The Asset October 2010 by Chito Santiago
Campbell Tupling: We see a lot of upside for ETFs |
For John Campbell Tupling, CEO of CIMB-Principal Asset Management Berhad, 2010 is still a bit of a recovery year for the asset management industry in Malaysia. While the market had rebounded somewhat in 2009 and had some major pick-up early this year, it went through a correction in May and June. Retail investors are still wary, although the institutional investors are starting to invest, which is a good sign, he says.
“There had been a number of funds launched at the retail level, but their average size was only 41 million ringgit (US$13.23 million), which was an indication that there still isn’t enough positive market sentiment out there to warrant the launching of more new funds,” he notes.
As Campbell Tupling points out, CIMB-Principal is achieving some solid sales – its retail equity sales are up more than 100% this year over the same period last year. However, these are not the kind of numbers that they are hoping for, especially in view of how much the market has recovered and of the available opportunities.
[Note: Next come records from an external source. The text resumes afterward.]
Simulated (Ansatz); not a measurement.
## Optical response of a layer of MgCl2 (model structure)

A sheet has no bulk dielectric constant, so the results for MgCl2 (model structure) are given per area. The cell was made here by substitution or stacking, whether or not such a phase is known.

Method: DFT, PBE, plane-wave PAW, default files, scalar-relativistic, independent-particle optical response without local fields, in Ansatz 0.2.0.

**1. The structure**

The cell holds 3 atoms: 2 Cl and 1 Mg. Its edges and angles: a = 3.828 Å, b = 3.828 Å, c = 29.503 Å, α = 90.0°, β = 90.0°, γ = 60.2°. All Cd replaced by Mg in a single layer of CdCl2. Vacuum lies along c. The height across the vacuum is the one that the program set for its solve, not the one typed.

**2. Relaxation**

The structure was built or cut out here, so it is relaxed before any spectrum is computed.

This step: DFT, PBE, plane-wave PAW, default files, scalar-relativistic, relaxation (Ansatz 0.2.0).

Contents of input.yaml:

CIMB-Principal has assets under management of 23 billion ringgit as of the end of August 2010. It has 68 unit trust funds, including six wholesale funds and two exchange-traded funds (ETFs). These include 22 Shariah-compliant unit trust funds in Malaysia, while the rest are conventional funds. In Malaysia, the company has launched three funds so far in 2010 and it is looking at a number of ideas. “Our domestic portfolio is fairly full, so we will be looking for opportunities across the region, which we have been doing for the past three years,” Campbell Tupling explains.
CIMB-Principal has bought BT Asset Management in Thailand from BankThai and brought it under the CIMB-Principal umbrella. “We are looking at product sharing across Indonesia, Singapore, Malaysia and Thailand,” he adds. “With this acquisition, we will be able to meet the Thai demand for regional funds fairly quickly and efficiently.”
Broad appeal
Broad appeal
In January this year, CIMB-Principal launched the CIMB Islamic Global Commodities Equity Fund, a Shariah-compliant fund that provides investors broad investment opportunities in global commodities. The fund provides exposure to stocks that will benefit from the strong and rising demand from natural resources and basic materials, namely energy, metals, agriculture and renewable energy.
The fund offers potential capital growth over the medium to long term, by investing at least 70% of its net asset value (NAV) in Shariah-compliant equities and
Shariah-compliant equity-related securities of companies that are primarily engaged in activities related to commodities. In addition, it may invest in Shariah-compliant derivatives such as commodity ETFs and commodity indices if they offer a more compelling alternative to equities, but subject to a maximum of 28% of the fund’s NAV.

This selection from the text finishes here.